[B.A.T.M.A.N.] link alternation when radios are not on batman-adv router?

Dan Denson dandenson at gmail.com
Sat Mar 31 17:45:21 CEST 2012


 
> batman-adv makes no difference between ethernet or radio interfaces,
> they are all simply just interfaces that somehow link to other
> batman-adv nodes (with some -or zero- packet loss)
> so link alternation would work the same: if packet comes in through
> radio, and batman-adv can reach the destination through the ethernet
> port (it doesn't matter if that implies hopping through more
> batman-adv nodes) it will prefer sending it through this "alternate"
> path (alternate in the sense it doesn't use the same interface the
> packet came in)

So how does hop count come into play or does it? Is it just the connection quality that is considered?

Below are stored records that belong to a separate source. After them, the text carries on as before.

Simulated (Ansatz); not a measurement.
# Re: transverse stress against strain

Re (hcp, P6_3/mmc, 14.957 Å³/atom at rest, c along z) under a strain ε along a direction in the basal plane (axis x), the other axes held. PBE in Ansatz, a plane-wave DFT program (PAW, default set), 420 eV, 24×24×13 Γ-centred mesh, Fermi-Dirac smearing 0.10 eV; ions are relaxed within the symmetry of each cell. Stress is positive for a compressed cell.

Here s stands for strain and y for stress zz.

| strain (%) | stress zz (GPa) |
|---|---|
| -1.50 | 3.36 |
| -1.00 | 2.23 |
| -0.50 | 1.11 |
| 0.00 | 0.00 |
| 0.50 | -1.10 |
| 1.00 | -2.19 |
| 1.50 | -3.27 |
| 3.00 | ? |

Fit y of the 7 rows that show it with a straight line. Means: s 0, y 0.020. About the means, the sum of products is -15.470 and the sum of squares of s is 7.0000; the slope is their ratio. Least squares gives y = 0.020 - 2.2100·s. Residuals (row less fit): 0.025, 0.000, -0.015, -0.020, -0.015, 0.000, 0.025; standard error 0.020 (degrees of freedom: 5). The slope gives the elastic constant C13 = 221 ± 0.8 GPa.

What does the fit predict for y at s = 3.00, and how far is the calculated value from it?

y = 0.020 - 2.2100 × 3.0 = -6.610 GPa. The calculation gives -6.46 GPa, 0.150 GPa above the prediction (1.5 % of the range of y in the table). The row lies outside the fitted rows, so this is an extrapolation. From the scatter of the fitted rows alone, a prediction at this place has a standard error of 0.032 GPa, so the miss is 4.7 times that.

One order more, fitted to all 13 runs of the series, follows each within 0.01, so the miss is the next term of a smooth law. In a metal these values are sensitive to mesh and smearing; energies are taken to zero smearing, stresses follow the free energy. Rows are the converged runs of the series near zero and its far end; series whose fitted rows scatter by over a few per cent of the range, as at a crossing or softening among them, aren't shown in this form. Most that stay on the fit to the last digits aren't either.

> A long thread earlier this month was particularly clarifying on the subject.
> https://lists.open-mesh.org/pipermail/b.a.t.m.a.n/2012-March/006351.html
> 
Thanks, I'll check that out

> Yes. in addition you might also be interested in interface bonding,
> which is not enabled by default but can be activated after
> understanding a few caveats. it's documented on batctl manpage online.

I read up on bonding, I think that leaving the dynamic interface alternation is more ideal but I think I'll play with it.

> 
> If picostations are only connected point-to-point to each other, and
> there are no other clients sending traffic to them (except the
> supernodes), then interface alternating won't take advantage of the
> "faster dual link connection"
> You must use interface bonding to achieve that.
> 
> Interface alternating would be useful, for example, if picostation2
> from supernode2 was receiving a radio transmission from a distant
> supernode3 (not pictured) destined at supernode1. Then, instead of
> trying to relay the packets through that same picostation2, it would
> use picostation1 to send them and avoid reusing the same interface.
> 
> Cheers!
> 
> Guido

 I think I understand. Basically, so long as two interfaces both have a path the to destination of acceptable quality, it will send the packets out the interface that did not receive the packets. Hop count doesn't have a direct effect, we don't really care about hop count, only about link quality.

Is that the case?


If hop count doesn't really matter, how do I identify my high quality, high capacity backhauls?